When we do the canonical quantization, we promote $[\phi,\pi]=\delta(\vec{x}-\vec{y})$ and the equation of motion for $\phi$ is

$$\frac{\mathrm d\phi}{\mathrm dt}=i[H,\phi]$$

Why should $i[H,\phi]$ has the same form as $\frac{\delta L}{\delta(\partial_t\phi)}$? This fact comes from where?

Answer

How to see it in canonical quantization: All operators $\mathcal{O}$ in a quantum theory fulfill the Heisenberg equations of motion

$$\frac{\mathrm{d}}{\mathrm{d}t}\mathcal{O}(t) = \mathrm{i}[H,\mathcal{O}(t)]$$ where $H$ is the Hamiltonian density and which is exactly the quantum version of the classical Hamiltonian equations of motion. So the fields, as they are operators, indeed must obey the classical equations of motion.

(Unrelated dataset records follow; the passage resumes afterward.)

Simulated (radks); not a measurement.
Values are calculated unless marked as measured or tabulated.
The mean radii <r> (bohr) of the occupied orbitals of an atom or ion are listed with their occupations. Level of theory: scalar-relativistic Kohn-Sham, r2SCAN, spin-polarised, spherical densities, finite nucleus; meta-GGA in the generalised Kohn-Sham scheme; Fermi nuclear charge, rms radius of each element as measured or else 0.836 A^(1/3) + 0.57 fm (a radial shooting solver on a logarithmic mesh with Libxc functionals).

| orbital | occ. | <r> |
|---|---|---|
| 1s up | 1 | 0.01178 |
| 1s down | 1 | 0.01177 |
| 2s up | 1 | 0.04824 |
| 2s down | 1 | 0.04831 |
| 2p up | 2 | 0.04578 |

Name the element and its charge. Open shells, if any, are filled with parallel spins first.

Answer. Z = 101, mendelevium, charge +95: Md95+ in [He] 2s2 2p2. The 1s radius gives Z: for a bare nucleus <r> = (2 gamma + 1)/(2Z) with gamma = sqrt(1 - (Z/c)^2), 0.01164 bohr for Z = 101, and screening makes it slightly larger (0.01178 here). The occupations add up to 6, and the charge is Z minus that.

How to see it in path integral quantization: Write $\phi'(x) = \phi(x) + \epsilon\delta(y-x)$ and observe the path integral measure is invariant under this. Expand the integrand to first order in $\epsilon$, and deduce

$$\int\left(\frac{\delta S}{\delta\phi(x)} + J(x)\right)\mathrm{e}^{\mathrm{i}S[\phi]+J\phi}\mathcal{D}\phi = 0$$ which is known as the Schwinger-Dyson equation. Setting $J=0$ gives $\delta S/\delta\phi = 0$ (inside the path integral, which is the PI version of "as an operator equation"), which is exactly the classical equation of motion.